The impact of reservoir modelling techniques on CO2 storage

CO2 storage could benefit hard-to-abate industries that face significant challenges in reducing their greenhouse gas emissions. To mitigate global warming without affecting industrial production, there is an urgent need to develop large-scale CO2 storage projects, which, among other factors, depend on reliable forecasts of subsurface CO2 behavior.

Knowledge of the fluid flow in depleted or producing reservoirs provides an important background, but cannot be directly applied to forecast the shape and position of the injected CO2 mass. In deep saline aquifers, one of the main promising storage sites with relatively high storage capacity, injecting CO2 (a lower-viscose fluid) into brine (a higher-viscose fluid) is sensitive to reservoir heterogeneities. Due to this viscosity contrast, CO2 retention is affected by permeability variations of less than one order of magnitude. Consequently, any permeability contrast within the reservoir can favor structural-stratigraphic and residual trapping mechanisms. Moreover, injection affects not only flow behavior near the wellbore but also geomechanical responses over larger areas, requiring a multiscale approach to represent the deep saline aquifer's heterogeneity. Given these particularities and considering that CO2 project forecasts rely primarily on reservoir modeling, questions commonly arise about which technique to use for constructing 3D geological models.

We present a comparative analysis of two stochastic methods for modeling reservoir properties: (1) Sequential Indicator Simulation/Sequential Gaussian Simulation (SIS/SGS) and (2) Multiple-Point Statistics (MPS). Both methods were used to build geological models of the Jureia-Ponta Aguda Formation, a deep saline aquifer in the offshore Santos Basin, Brazil. The formation is a 2,000 m-thick reservoir composed of fluvio-deltaic to shallow marine sediments occurring at depths below 800 m. Based on a dataset of 40 wells and 2D/3D seismic data, an area of 4,000 km2 was modeled at a 1:100,000 mapping scale, with representative geologic elements having a minimum dimension of 1 km. The comparison focuses on the dynamic response of each model under CO2 injection. Key inputs for decision-making in a storage project, including the well injectivity and the area affected by pressure variations and CO2 saturation, are quantified to assess the impact of the reservoir modeling technique on CO2 subsurface behavior.

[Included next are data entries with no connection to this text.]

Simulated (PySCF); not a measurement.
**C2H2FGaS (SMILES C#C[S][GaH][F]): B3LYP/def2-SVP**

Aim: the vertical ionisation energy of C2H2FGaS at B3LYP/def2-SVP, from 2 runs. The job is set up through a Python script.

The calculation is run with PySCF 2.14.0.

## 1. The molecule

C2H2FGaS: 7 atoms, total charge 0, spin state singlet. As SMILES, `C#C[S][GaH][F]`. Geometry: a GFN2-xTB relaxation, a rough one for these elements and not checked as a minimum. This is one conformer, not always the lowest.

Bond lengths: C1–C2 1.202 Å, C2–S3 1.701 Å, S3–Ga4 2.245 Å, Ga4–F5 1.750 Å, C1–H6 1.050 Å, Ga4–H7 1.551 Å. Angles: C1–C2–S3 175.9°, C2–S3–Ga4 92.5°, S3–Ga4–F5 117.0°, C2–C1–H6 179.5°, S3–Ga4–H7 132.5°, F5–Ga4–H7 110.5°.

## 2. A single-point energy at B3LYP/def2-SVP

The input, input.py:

The SIS/SGS model exhibits a more continuous distribution of reservoir properties, whereas the MPS model better captures the geometry of geological elements, resulting in a more discretized spatial distribution of facies, porosity, and permeability. In a direct comparison, the two models produce different fluid-flow behavior, and the MPS technique appears to be the best choice at first glance because it more accurately represents the inputs. However, the sparse subsurface dataset carries a high level of uncertainty, and different geologic scenarios have a greater impact on the CO2 plume geometry, the pressure front size, and well injectivity than the modeling methodology itself.

As the choice of modeling algorithm becomes less critical in the uncertainty process, addressing CO2 subsurface behavior should focus on the range of possible geologic scenarios. The structural-stratigraphic-sedimentologic framework, along with capillary pressure and drainage/inhibition permeability curves, is the key factor in reservoir models that support decision-making for a storage project.